Given a simple history can be mapped into a higher dimensional state, Markov chains are much more common than they first seem, so it's basically* always possible to dismiss any physically implementable system as "a Markov chain" if you're so inclined.

* While I wouldn't be surprised if someone has come up with laws of physics that can't be described by a Markov chain, mere quantum mechanics can.

2 comments

Why would analyzing something as Markov chain be dismissing it? Perhaps its Markov chains that are being dismissed?
The comment I am replying to looks like a dismissal, and does not look like an analysis.
Quantum mechanics can be described as a Markov chain? That seems plausible but I haven't worked with MCs enough to see exactly how. Could you please elaborate? It seems interesting.
If you want to study a quantum mechanical system in equilibrium at inverse temperature β, the interesting quantity is the partition function Z = tr exp[-β H]. This can be converted into a path integral Z = ∫ dφ exp[-S[φ]] which can be importance-sampled via the Metropolis-Hastings algorithm [mh] via Markov-chain Monte Carlo.

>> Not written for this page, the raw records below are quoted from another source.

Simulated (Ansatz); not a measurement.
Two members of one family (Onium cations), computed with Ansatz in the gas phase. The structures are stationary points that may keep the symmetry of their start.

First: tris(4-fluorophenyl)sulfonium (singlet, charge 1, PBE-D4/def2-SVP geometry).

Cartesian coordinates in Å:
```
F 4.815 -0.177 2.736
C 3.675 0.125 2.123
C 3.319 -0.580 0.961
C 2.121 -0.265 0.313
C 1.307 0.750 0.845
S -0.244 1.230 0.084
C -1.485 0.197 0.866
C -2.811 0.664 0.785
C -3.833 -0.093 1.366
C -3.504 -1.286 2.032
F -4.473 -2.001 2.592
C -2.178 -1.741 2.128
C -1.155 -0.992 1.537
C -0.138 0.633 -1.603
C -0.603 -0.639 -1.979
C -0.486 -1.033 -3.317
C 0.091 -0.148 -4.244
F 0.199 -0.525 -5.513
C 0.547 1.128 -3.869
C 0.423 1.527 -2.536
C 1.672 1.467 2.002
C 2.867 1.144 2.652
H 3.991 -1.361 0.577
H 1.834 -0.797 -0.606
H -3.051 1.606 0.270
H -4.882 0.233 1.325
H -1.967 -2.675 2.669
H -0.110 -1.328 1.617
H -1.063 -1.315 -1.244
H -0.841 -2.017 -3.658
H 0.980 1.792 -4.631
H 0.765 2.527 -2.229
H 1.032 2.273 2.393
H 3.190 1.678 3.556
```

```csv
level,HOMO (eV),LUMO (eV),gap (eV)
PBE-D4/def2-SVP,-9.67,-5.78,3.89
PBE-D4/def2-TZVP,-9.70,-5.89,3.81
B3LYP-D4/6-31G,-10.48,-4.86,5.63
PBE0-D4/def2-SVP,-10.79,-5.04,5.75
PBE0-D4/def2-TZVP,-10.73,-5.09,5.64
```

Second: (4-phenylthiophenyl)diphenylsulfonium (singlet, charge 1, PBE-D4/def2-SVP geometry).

This approach is commonly used in lattice field theory [lft], where the Hamiltonian H is that of a discretized spacetime (or the problem is formulated in terms of the action S to begin with).

Real-time problems in quantum mechanics involve exp[i t H] which brings a horrible complication called the sign problem [sign]. The one-sentence summary is that exp[-β H] is positive-definite but exp[i t H] is not and it's not clear how to incorporate a complex Boltzmann weight as a probability for MCMC.

mh: https://en.wikipedia.org/wiki/Metropolis%E2%80%93Hastings_al...

lft: https://en.wikipedia.org/wiki/Lattice_field_theory

sign: https://en.wikipedia.org/wiki/Numerical_sign_problem

A Markov process is a random process where the new state only depends on the old state, not anything else. This can be stretched to include almost anything, since you can expand the definition of the state to record history or whatever you want, although you may make the process much more difficult to work with mathematically. In other words, the fact that something may be a Markov process is generally not interesting, because it is a very broad definition, and doesn't guarantee any interesting properties without further assumptions.

The wavefunction in QM doesn't evolve randomly, so I would say it is not technically a Markov process. On the other hand you can create a theory of observables derived from QM that is "random" (depending on your interpretation of quantum mechanics).

You will have a hard time constructing Markov Chain that correctly models the real-time evolution of physical quantum-mechanical observables. The problem is that the transition matrix that governs quantum-mechanical evolution is exp[i t H], which is not a well-formed probability distribution.
I would have said something very close to zeofig's answer, with the one significant change being to say that a deterministic system is itself a very boring kind of Markov chain where all states' transition probabilities are exactly 0 or 1.